There are different types of japanese baths: from the hot springs where you bathe in natural ponds, to modern ceramic or acryl tubs equipped with recirculating systems. A tub relatively unknown in the west is the wooden tub, which combines the advantages of being compact and built with natural material. A wooden bathtub has high thermal insulation and soft touch, moreover it generates a soothing cedar aroma when filled with hot water.
I read often of so called “japanese tubs” built with inappropriate woods, using mitered joints or other faulty details which will cause poor performance and leaks. I decided to write this short stub to stand up about this point: even if they are becoming trendy, do not mess up with japanese tubs. Please. Some people may like sushi, some people may prefer a steak, but do not say that a steak is a kind of sushi, otherwise communication will lose its effectiveness.
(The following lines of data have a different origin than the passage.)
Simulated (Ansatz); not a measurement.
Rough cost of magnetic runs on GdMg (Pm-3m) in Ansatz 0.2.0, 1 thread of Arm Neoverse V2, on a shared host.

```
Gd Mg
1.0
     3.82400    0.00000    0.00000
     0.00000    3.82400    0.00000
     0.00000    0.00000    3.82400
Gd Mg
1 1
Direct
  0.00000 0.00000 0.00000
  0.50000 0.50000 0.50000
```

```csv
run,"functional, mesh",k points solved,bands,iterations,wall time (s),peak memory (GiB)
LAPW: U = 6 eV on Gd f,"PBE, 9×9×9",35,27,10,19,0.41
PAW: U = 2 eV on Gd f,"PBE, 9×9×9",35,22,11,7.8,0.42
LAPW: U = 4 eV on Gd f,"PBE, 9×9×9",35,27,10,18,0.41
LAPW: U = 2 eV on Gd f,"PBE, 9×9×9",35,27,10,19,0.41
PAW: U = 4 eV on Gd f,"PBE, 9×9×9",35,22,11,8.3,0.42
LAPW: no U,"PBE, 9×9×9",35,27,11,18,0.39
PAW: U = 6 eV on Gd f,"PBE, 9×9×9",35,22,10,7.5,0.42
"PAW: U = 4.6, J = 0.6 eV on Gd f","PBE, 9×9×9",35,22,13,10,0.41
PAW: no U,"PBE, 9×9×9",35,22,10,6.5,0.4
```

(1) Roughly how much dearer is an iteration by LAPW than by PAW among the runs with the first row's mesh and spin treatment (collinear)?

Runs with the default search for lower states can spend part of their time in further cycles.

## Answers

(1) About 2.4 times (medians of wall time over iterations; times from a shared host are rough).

I think that there are many types of deep soaking tubs, many types of ofuro-style tubs etc. Anyway we should be more precise when we talk about a “japanese tub”. First of all, japanese tubs are made in Japan. (aka: Chinese tubs are made in China or american tubs are made in the US). If they are made in wood, they should use only coniferous wood (not teak, mahogany etc.). Then these tubs should be handmade, using techniques of wood joinery derived from traditional ship building. Only these details developed during the centuries guarantee performance, durability and genuinuity.